I am particularly pleased to speak in a debate secured by the hon Member for Redditch because I remember her in November last year advising 65-year-old women to get an apprenticeship—that was also mentioned by the hon. Member for North West Durham. I am not sure why those women would want to undertake an apprenticeship if not to begin a career that would last a few decades, but perhaps things are a little different down Redditch way. The speech by the hon. Member for Redditch was very complimentary about the UK Government’s track record in this area, but sadly I would argue that the Government she supports are very bad at supporting women in work. I could run through the entire gamut of failures, but I will settle for just a few.

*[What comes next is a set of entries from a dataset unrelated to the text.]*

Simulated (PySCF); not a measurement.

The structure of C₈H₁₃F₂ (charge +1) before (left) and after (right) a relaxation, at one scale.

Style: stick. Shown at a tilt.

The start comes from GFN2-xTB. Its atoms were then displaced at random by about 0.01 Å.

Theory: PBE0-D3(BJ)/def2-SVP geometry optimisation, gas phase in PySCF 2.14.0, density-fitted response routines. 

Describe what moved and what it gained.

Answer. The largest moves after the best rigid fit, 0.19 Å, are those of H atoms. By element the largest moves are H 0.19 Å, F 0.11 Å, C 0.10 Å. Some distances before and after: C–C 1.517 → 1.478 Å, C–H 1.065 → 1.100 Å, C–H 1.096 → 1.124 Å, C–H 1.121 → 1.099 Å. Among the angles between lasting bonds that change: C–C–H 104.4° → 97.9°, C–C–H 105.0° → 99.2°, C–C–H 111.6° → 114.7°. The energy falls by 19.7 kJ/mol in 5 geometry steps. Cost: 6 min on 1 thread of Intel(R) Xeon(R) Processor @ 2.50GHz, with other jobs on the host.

First, the two-child cap for child tax credits. Whoever thought that that was a good idea? Who sat down one day and thought that the third child costs nothing to bring up? Who thought that the best way to help parents survive in a challenging job market is to cut the amount of money they have to live on? How does that help children to grow up strong enough to be productive members of society and contribute to the economy? Women’s Aid calculated that that move alone put 200,000 children below the poverty line—that is 200,000 children going hungry because this Government lack simple human decency.
Library research from last year showed that 86% of the impact of austerity cuts lands on women and will continue to do so in future. WASPI women who are not too busy doing an apprenticeship will tell you just how unfair the sudden hikes in retirement age are. Indeed, the costs to individuals associated with the gender pay gap continue into retirement because female retirees end up with smaller pensions than their male counterparts, but still there is no action to address that.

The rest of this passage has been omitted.